Search code examples
c++treesitter

Tree sitter query: optionally step into a node


I want to extract all function names from some C++ source code via a tree_sitter query. (link to playground

Here is my query:

(function_definition
    declarator: [
        (reference_declarator (function_declarator declarator: (_) @name))
        (function_declarator declarator: (_) @name)
    ]
 ) @func

And here is the source code that I'm testing it on:

void sayHello() {
    cout << "Hello, World!" << endl;
}

blah::mlah cram::greet(const string& name) {
    cout << "Hello, " << name << "!" << endl;
}

blah::mlah& greet(const string& name) {
    cout << "Hello, " << name << "!" << endl;
}

blah::mlah& cram::greet(const string& name) {
    cout << "Hello, " << name << "!" << endl;
}
  1. It seems like a bug to me that I must go through the reference_declarator node to get to the function_declarator node when the function returns a reference to an object.

  2. Imperatively, I could optionally iterate into the reference_declarator. But queries do not traverse, they match.

I read through the tree sitter querying spec, and I couldn't figure out a way to shorten my query. I want to say "Given a function declaration, find the name of the declarator", but I do not know how to express it with the existing grammar.


Solution

  • A treesitter query is essentially a path to a node. You can't skip directories when specifying a filename path and you can't skip a node-type when specifying a treesitter query.

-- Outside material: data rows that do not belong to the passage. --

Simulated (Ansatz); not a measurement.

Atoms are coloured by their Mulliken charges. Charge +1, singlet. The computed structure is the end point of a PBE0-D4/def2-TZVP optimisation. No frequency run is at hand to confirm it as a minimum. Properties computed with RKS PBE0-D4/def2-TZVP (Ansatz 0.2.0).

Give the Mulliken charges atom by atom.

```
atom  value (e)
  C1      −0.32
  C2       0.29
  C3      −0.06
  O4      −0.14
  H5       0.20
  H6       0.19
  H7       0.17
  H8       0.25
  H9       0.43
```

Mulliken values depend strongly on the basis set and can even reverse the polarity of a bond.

    So if the target node can appear in two different contexts, you need two different paths. I've come across this recently with decorated and undecorated functions in Python. You need two distinct queries to get both.

    Interestingly though, these paths don't need to start at the root or anywhere in particular. So if the context of function_definition > reference_declarator is not required to disambiguate, you could just use:

    (function_declarator declarator: (_) @name)
    

    To get all the function names.